Labour Market Sees Part-Time Revival
The monthly employment statistics for Australia, released yesterday by the ABS, showed signs of promise for the workforce with a welcome growth in the numbers.
April surpassed expert predictions and saw 37,400 extra jobs filled throughout Australia, dropping the unemployment rate to 5.7%. This marks the seventh straight month in which the country has added jobs. Should this trend continue, the country could potentially come close to the 5% unemployment rate by the end of the year – a figure that many economists term “full employment”.
South Australia was the state with the highest unemployment of the month, with a figure of 7.3%, and New South Wales the lowest with 4.7% – a four-and-a-half year low. Victoria sat at 6.1%, Queensland at 6.3%, and both Western Australia and Tasmania at 5.9%. All states except South Australia experienced a desired drop in unemployment.
The overall participation rate – a figure that reflects to the number of people either employed or actively seeking employment – remained stable at 64.8%.
HSBC Australia chief economist Paul Bloxham told the Herald Sun that the report indicates that the jobs market is “showing signs of life” after a disappointing year and a half.
Rise of Part-Time
However, the number of monthly hours dropped by 4.3 million hours nationally, highlighting the rise of the part-time position. Full-time positions decreased by 11,600 whereas part-time employment saw a growth of 49,000. The past year has seen only 80,700 full time roles created, versus 111,3000 part-time positions. This means that approximately two thirds of the job increase since last April have been part-time work.

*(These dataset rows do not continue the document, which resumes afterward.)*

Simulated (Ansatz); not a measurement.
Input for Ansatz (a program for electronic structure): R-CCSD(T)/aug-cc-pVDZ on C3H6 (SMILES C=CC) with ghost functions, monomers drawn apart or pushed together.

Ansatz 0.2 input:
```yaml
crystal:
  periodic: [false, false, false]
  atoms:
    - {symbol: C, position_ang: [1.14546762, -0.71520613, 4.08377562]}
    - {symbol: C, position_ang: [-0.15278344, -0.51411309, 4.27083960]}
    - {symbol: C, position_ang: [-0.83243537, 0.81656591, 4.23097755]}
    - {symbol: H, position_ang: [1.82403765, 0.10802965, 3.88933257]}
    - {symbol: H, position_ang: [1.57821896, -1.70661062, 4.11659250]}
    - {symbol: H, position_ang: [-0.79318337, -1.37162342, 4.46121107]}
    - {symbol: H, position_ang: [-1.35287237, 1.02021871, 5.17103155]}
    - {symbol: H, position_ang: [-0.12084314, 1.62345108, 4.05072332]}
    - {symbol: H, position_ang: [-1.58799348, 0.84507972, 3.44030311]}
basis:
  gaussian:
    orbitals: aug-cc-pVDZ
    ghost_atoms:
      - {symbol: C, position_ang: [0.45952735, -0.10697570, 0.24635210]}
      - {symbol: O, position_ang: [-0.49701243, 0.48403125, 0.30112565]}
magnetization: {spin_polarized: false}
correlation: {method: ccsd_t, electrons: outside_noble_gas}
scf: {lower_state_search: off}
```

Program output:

“April’s entire job gains were part-time. Full-time employment losses meant that employers effectively downgraded some positions, which was reflected in a 0.3 per cent decline in hours worked,” Citi economists told SBS.
This raises concerns that many Australians are not getting the hours they were hoping for.
Opposition employment spokesman Brendan O’Connor criticised the government for backing cuts to penalty rates and swelling taxes during a period of low wages growth.
“It is good for people to be employed but to have a job that might be two hours a week is not necessarily sufficient,” he said to reporters in Brisbane.
“There’s no point in saying that people are in the labour market if you have in excess of one million people saying we can’t find enough work.”
Australian Chamber of Commerce and Industry chief James Pearson told AAP the figures indicated that employers are keen to hire.
“Rising part-time employment is a natural feature of an economy undergoing structural change and as the Reserve Bank noted this month, part-time work is chosen by many people juggling responsibilities,” he said.
“It makes the story a bit less positive, but it’s still a strong report,” Bank of Melbourne senior economist Janu Chan told Business Daily.